Friday, January 16, 2009

Remember my songs...

A crowded garden, a thousand lights. Countless people, countless voices: a multitude of emotions.

An old man in a black tuxedo, playing the piano and singing old, sad songs. "For the price of a smile", he says, "all for a smile".

So we sit around the table, smiles upon our faces, tears glistening in our eyes, and the foreboding of loss heavy in our heart. And we pay for the songs with smiles and we sing along, each of us trying to make the evening memorable.

Chaltay, chaltay, mairay ye geet yaad rakhna...
As you move on, remember my songs...

It was definitely memorable. That walk, the play of emotions across a face, the confusion, the shy smiles; the hesitant admission, the laughter and the tears. And the promise to remember forever...


28th April 2007.

The presence of absence...

When someone dies, we all know what the waiting and mourning period is. It’s like an in built program. We cry the first day and it hurts like hell. We cry the second day too. By the third day, a sort of hysterical relief kicks in. We find our selves laughing crazily at stupid things. Then slowly but surely the storm starts to pass. We get comfortably numb, and yet, we never forget. A little gesture, a forgotten scent, anything can spark a flood of memories and the dull, silent ache is right there, in your heart.

It’s all right. Like I said, that’s how we’re programmed. We learn to accept death. We know how long to mourn, how long it’s supposed to hurt; how long it’s acceptable to cry about it; when the broken heart should mend.

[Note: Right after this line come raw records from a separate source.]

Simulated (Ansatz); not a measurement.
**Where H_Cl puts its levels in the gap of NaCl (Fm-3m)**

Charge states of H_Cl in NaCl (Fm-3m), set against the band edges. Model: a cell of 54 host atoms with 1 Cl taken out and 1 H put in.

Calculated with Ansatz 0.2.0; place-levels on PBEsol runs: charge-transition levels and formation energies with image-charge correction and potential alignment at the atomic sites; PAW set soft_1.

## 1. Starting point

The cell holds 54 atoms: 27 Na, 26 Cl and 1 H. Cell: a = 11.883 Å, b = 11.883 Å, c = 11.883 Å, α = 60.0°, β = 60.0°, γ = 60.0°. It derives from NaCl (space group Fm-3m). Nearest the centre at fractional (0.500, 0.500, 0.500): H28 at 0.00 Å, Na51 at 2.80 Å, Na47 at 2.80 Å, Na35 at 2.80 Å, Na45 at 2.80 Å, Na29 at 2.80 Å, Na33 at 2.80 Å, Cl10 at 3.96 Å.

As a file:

But what is the mourning period for a loved one lost, not to death, but in the countless unmarked streets of life? How long should we hurt? When should the heart forget? Should we wait, clasping the hurt to ourselves, or should we give it up and accept the absolute presence of absence?

I only wish this was an inbuilt program too.


“With searching comes loss, and the presence of absence.”

We'll go down fighting...

Life is so vast, we never know what is significant in the grand scheme of things, and what is not. What should matter and what doesn’t. What should hurt and what shouldn’t. What we should remember and what we should banish to the dark recesses of our mind.

So we live it like we would live a moment. We live so everything is significant. Everything hurts, and every little joy is bliss. And we forget nothing, and remember forever. And in that one moment, we live eternity.

Life’s tough. Fortunately, we’re tougher.

Monday, January 5, 2009

Some where beyond the heart

Aur kuch dair main jab phir mairay tanha dil ko
Fiq'r aa le gi ke tanhai ka kia chara karay
Dard aaey ga dabay pao'n liey surkh chiraagh
Woh jo ik dard dharakta hai kahin, dil se paray

Dil se phir ho gi mairi baat, k aey dil aey dil
Ye jo mehboob bana hai tairi tanhai ka
Ye to' mehmaa'n hai gharri bhar ka chala jaey
Mushta'al ho ke abhi uthein ge wehshi saa'ey
Ye chala jaey ga, reh jaein ge baqi saey....


And in a little while, when my lonely heart will, once more,
Be distraught with worry, to find a solution to its loneliness
Pain will steel through me, glowing lantern held aloft:
The pain that beats somewhere beyond the heart;

And to my heart I'll say: O' heart,
This alleviator of your loneliness, your companion in solitude
Is, but the guest of a few moments, he will leave.
And clouds of gloom, banked down, will ignite again;
It is shadows that will remain; he will be gone...


So there it is. Love and betrayal. Reality barging in, to drag us out, kicking and screaming, of our love induced stupors.

Until it's just "me" again. And a memory of "us".

I don't believe in "happily ever after"s. Not for Romantic love, or any other kind. It's a wave, not a tide. It doesn't last a life time, or even half a one. It's a crazy little see-saw, where all the "downs" hurt like hell.

And yet, if you look back, when the pain has dulled a little, and if you really really try, it will let you look beyond the heart break. That's where the beautiful memories live.

So we march on to the beat of our hearts, knowing how it will be, ignoring all the warnings of our calculating brains. We march on, because it's the memories that make life worth living any way.

[It's Faiz again. I can't imagine how one person could express every one of the emotions we experience in our lives, with such soft poignancy. I wish he was still alive and I could meet him.]